Talking about this to software engineers (this is pre vibe-code era), you get a response like "this is too low level and not worth it".
More such talks needed!
scottgg 1 day ago
If you’re already competent with systems languages in keen to _go on a wild deep dive_ into this sort of perf engineering, where’s a good place or good resources to get started ?
[-]
- matt_d 1 day ago
  Start here: "The Microarchitecture of Superscalar Processors," J.E. Smith and G.S. Sohi, Proc. IEEE, vol. 83 (1995) https://doi.org/10.1109/5.476078 https://courses.cs.washington.edu/courses/cse471/01au/ss_cgi...
  It's very brief (so if you only have time to read one thing you won't waste a single minute: it's to the point) and (perhaps surprisingly, given its publication date) highly relevant: In fact, right after reading Section IV.C (AMD K5) you should be able to immediately jump to and understand the microarchitectural diagrams of, say, AMD Zen 2: http://web.archive.org/web/20231213180041/https://en.wikichi... http://web.archive.org/web/20231213180041/https://en.wikichi... ...and any other contemporary CPU.
  Smith & Sohi paper is going to give you great intuition for what's essentially implemented by all modern CPUs: restricted dataflow (RDF) architecture.
  A great follow-up is a short blog post "A whirlwind introduction to dataflow graphs" by Fabian “ryg” Giesen: https://fgiesen.wordpress.com/2018/03/05/a-whirlwind-introdu...
  For context, all superscalar dynamically scheduled (out-of-order) CPUs implement RDF, introduced by Yale Patt's research group's work on High Performance Substrate (HPS). This work pretty much defined the modern concept of a restricted dataflow CPU: breaking complex instructions into smaller micro-operations and dynamically scheduling these to execute out-of-order (or, to be more specific, in a restricted dataflow order) on multiple execution units.

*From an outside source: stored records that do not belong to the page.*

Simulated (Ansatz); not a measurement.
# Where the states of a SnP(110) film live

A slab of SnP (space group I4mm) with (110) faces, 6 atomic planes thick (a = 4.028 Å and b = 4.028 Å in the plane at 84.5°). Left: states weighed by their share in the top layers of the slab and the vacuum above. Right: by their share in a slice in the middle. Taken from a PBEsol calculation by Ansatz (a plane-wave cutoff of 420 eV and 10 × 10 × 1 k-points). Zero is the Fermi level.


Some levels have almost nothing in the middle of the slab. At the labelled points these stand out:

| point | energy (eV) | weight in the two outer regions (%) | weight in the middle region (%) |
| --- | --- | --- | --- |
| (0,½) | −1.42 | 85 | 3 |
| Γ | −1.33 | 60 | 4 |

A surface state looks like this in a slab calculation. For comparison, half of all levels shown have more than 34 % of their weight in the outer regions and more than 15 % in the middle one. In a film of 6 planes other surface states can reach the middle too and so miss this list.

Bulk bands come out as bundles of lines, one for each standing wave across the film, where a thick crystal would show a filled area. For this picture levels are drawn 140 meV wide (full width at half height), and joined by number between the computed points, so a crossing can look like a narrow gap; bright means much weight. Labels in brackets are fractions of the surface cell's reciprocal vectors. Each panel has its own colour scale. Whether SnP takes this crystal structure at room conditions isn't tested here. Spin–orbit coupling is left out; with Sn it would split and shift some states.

  (If you're curious, the "restricted" part comes from the finite instruction window delimiting the operations to be scheduled, which stems from the finite size of all the physical resources in real hardware, like the ROB/reorder buffer. The "dataflow" comes from having to respect data dependencies, like `A = 1` and `B = 2` having to execute before `C = A + B`, or `MOV A, 1` and `MOV B, 2` having to execute before `ADD C, A, B`; but note that you can freely reorder the aforementioned moves among themselves as long as you execute them before the add: a schedule/execution order of `MOV B, 2; MOV A, 1; ADD C, A, B` is just as valid).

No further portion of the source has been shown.